You need a (non-computed) owner column in every table. In terms of populating that, you can add the Users Email address as a Special Value when a User adds a thing.
Indeed, if a users email address was changed then you would need to update all their owned rows in all tables, otherwise they would lose access to those rows.
Is this something that’s likely to happen very often?
Okay. So it’s not that users will actually change their email address, but rather that you may want to change which users have access to certain data - yes?
If that’s the case, then the best solution will be to use Roles as Row Owners. With this, you define a Role (lets say Admin, for the sake of example), and then you can assign that role to one or more users. Then instead of adding a users email address as the row owner in your Things tables, you add the word “Admin”. Then every user with that role will have access to those rows.
If one of your Admin users changes, you simply remove the role from that user and assign it to another.
So just to understand - I could use the Client Name as a role, and assign that as a row owner. Any user with that Client name as role could see the content?
Also on this note - we have 3 apps all sharing the same data.
One for internal staff, one for clients, and one for field staff. Would you recommend building all within one app using roles and permissions to segment things off from each other? or 3 separate apps?

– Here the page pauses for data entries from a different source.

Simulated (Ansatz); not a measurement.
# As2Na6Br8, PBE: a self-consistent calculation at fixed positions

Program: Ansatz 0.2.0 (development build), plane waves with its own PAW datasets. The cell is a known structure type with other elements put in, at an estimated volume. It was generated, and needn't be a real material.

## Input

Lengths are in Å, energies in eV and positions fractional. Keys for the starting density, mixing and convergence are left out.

All use same data but apps have different workflows and data access levels
Yep, that’s exactly right, and that’s a classic use case for Roles.
Just one word of caution. If you need to assign more than one role to any user, then you won’t be able to do that with Glide tables. This is because in order to assign multiple roles, you need a non-computed array column, and there is no way to create that in a Glide Table. So you’d need to use a Google Sheet (or Excel/AirTable) for your Users table.
That’s really up to you - either way can work.
Personally I prefer the multi-app approach. This comes from experience. I started off by building one big mega-app for the company I work for. After a while it became way too big and complex, and was very difficult to maintain and manage. And it also started to bog down for the users. I’ve since split it into six separate Apps (all sharing the same data source), and it’s much easier to maintain.
But YMMV. I’d recommend at least creating a separate client app, as I’d imagine their user interface will probably be significantly different to that of your internal users.